January rolled around and I was reaching my limit of how much more I could withstand in the little puddle of my slowly wasting away life I was wallowing in. Utterly depressed, I was becoming physically ill from my office job. More and more frustrated at how I felt every day, I knew I had to make a change. I was going to quit my job. That was it. It couldn’t be any worse than wanting to down a bottle of vodka at lunch every day just to make it through another ice breaker or story about my co-worker’s childbirth. I hate babies and kids FYI. My plan was vague but it was a plan and I wasn’t going to back out. I couldn’t. I saved my money, updated my resume, put in countless hours hustling for a better opportunity and just hunkered down until the time was right. I could conjure up the whole book series about how bad my last job was. It did, however, afford me a lot of opportunities to advance my skills and learn what I hated. I owed them nothing but I understand what respect is. I gave myself 6 months to get my shit together.

May was here and I was about to lay waste to everyone in my way. Every day the anxiety and sheer chaos from my office job made my body hate me. Job outlooks were so depressing I felt I was doomed. I made a phone call to one of the most epic people I know, Frank over at Thingergy Inc, who I had been doing work for on and off for a little while. Everything changed in that one simple phone call. I put my notice in at the soul-sucking office job shortly after. That phone call…changed my life. It changed everything.

  • July 14th, 2017 was the last day of my job.
  • July 17, 2017 I had a business license in my hands.
  • July 18th, 2017 I was on a plane headed to LA.

There was no turning back now.

August I had the biggest job I have ever had, literally and figuratively with Thingergy which almost broke me but it was finished. I saw it in person. I almost cried. I’ll never be able to share it with you. Go nuts on what you might think it is…

November hit hard and I had officially formed my business into Wartooth Designs LLC. That fancy bit on the end makes me legit. There was REALLY no turning back now. I finished what I set out to do. I continue to do that in everything I have done this year. I stopped hesitating. Hesitation is an opportunity lost. I went for it. I started making decisions and following through with them not thinking about what others might think or how they would react. I was owning my actions. I created without fear. Without anything standing in my way.

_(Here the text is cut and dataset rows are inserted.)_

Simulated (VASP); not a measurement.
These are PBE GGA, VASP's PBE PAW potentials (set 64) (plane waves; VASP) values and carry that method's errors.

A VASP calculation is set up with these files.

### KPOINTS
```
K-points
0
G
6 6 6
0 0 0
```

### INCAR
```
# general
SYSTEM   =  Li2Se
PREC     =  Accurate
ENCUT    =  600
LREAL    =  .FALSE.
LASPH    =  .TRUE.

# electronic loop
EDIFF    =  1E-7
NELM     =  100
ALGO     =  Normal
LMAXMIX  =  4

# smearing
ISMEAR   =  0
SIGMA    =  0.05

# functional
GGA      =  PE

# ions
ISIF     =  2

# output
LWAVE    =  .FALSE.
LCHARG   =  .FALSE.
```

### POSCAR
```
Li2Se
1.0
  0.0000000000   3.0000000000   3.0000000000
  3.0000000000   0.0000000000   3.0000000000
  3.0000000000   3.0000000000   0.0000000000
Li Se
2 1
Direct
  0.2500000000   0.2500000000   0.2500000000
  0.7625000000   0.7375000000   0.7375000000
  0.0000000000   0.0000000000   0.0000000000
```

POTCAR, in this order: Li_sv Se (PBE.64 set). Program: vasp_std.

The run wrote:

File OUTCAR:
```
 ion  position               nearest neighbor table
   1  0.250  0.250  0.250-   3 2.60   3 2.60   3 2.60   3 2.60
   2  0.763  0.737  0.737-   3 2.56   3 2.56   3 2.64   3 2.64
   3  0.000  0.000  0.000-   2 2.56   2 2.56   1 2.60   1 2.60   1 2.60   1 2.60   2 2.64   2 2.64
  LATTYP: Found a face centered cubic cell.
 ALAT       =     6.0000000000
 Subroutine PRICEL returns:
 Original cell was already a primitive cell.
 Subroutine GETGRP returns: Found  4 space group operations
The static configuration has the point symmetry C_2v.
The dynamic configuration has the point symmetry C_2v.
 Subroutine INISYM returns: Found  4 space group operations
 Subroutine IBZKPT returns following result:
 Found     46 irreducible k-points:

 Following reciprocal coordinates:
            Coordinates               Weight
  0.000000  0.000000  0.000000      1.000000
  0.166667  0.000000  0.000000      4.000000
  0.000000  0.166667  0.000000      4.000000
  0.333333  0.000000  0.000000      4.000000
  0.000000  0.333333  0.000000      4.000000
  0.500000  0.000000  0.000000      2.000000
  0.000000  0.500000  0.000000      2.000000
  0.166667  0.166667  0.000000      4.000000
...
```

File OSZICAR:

2017 was the year I made things happen. It wasn’t always pretty and I failed more than I ever want to think about. I learned something every time I screwed something up. I learned every time I finished something and it wasn’t perfect. I learned how to fix it for the better next time. I was never going to improve if I never actually did anything. I made coloring books, I created sculptures, I wrote blogs, I streamed live on Twitch. I did it. These projects will continue to evolve. They are starting points. Everything that you do is a starting point even if its a “finished piece”. The next one will be better…and the next one after that…and after that.

I am late posting this. Again, it’s finished. Not perfect.